What makes One Music Server Sound Better than Another?


So this week my Mojo Audio DejaVu music server that I have used for the past 2-3 years crapped out. Benjamin at Mojo was more than helpful and the DejaVu is on its way to Mojo Audio where it will make a full recovery.

Thankfully, I still have my Antipodes DX2 Gen 3 (their former flagship) music server so I hooked it up. After wrestling with Roon protocols, transfers, and set-up menus, I was able to get it going so I have music. The DX and my Sonore Sig Rendu SE opt. are both connected to my network so the DX (like the DejaVu), is only being used as a Roon core and the Sig Rendu SE serves as the Roon endpoint for streaming Tidal and Qobuz, with a direct USB connection to my DAC.

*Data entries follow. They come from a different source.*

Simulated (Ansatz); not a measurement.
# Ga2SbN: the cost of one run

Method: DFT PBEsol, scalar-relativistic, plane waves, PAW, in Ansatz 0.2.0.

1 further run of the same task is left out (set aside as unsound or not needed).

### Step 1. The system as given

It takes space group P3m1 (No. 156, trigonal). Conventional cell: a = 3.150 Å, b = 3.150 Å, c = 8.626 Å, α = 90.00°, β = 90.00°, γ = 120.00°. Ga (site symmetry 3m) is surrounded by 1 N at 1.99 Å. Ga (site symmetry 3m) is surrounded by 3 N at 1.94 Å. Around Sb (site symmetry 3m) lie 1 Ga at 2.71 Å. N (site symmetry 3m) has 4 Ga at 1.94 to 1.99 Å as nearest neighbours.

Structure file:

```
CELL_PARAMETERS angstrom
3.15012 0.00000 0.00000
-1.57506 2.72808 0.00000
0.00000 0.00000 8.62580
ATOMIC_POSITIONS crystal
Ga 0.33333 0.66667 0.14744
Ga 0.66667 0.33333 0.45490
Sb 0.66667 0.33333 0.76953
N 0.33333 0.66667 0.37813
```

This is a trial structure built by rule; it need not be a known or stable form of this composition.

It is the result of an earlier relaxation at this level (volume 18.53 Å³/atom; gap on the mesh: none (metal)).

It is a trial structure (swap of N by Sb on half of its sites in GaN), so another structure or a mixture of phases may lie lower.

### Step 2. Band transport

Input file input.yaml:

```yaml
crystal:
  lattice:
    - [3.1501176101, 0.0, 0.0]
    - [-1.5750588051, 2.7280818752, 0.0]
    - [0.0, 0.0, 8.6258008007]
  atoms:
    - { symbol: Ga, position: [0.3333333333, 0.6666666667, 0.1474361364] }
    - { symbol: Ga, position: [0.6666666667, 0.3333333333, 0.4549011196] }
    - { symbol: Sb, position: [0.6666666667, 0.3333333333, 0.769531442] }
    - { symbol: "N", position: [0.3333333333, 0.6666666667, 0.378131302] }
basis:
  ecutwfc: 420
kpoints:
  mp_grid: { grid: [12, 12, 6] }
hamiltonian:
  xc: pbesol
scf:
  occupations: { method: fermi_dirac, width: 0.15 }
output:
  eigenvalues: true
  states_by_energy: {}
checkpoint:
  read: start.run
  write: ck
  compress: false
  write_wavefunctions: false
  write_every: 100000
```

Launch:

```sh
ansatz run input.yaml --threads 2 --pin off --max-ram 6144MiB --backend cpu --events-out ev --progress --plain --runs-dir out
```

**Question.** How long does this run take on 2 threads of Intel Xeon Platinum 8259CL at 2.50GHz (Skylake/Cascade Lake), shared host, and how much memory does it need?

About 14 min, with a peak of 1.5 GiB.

The point of this thread is to ask, how come I perceive the the DejaVu server as sounding better than the Antipdes DX? In fairness, the differences I perceive are not great but it seems the DejaVu is fuller sounding, more tonally rich, and bolder. Is this why some here spend $10K+ on a Grimm, Taiko or something else?

If a server is basically a computer, sending digital information to a streamer/endpoint and, assuming that digital information is transmitted asynchronously and reclocked by the DAC’s master clock, and assuming noise is not the issue (i.e., both units are quiet and there is an optical break between the network and both the server and endpoint) then what are the technical reasons one should sound better than the other? It is not that I want to spend $10K+ on a music server with a lifespan of maybe 5 years before becoming obsolete, but I would like to understand what more you are getting for your money. So far, the best I can come up with is lower internal noise as the major factor.

As a side note to the above, when I thought things looked hopeless for getting set up, I scheduled a support session with Antipodes and, although I lucked into the solution before the meeting time, Mark Cole responded ready to help. Setting up the session was super easy and reminded me of the superior level of support I had come to enjoy from Antipodes during the time that the DX was my primary server, including multiple updates and 2 or 3 hardware upgrades, which prolonged the service life of the DX. Good products and good company.

 

mitch2

it sounds better.  it does.

Not sure if this is jest.  But if it sounds better, which empirical result I am open to, then it is because there is a different configuration. The server is not sending the same set of bits, which necessarily means that the server has something different configured within the software.

Because it cannot sound anything but exactly the same unless the bits it sends are different. The receiver simply doesn't know whether those bits are coming from a fancy server or a Raspberry Pi. 

Dear jji666, if only the world and streaming music were so simplistic as you would like.  Have you ever tried to catch a chicken?  In theory it is very simple.  Reach down and grab the chicken.  In practice it is much more difficult.

Digital data transmission can be perfect for computing, and bit perfect when comparing the data streams of many music servers/streamers/players at widely varying prices. What can account for significant sonic differences despite being bit perfect has to do with the timing of the data stream as well as embedded noise and jitter. The objectivists will argue that they’re just ones and zeros, but when handling audio data streams there’s much more involved than just the data being bit perfect.

.  I have a fairly powerful machine currently running at 60x,

@jji666 and that is why it won't sound as good as dedicated music servers. 

@jji666 

That isn't to say that fancy servers don't have their advantages in terms of other functions and features, support, being well built, and looking cool.  But over a network, the packets don't know if they are coming from a supercomputer or a networked doorbell.  

It is not about the packets, it is not about the bitperfect-ness, the data will get there regardless, it is about noise. Read the link I posted previously from Antipodes. 

Imagine someone throwing a floating candy in a stream of water, and then 1 mile downstream you pick the candy out of the stream and eat it. A low grade computer is a contaminated sewer infested stream, with industrial waste, dark brown in color. A high end music server dedicated to audio the stream is pristine, perfectly clean, pure water. You get the candy with either stream, it is the same piece of candy either way, but which one would you eat.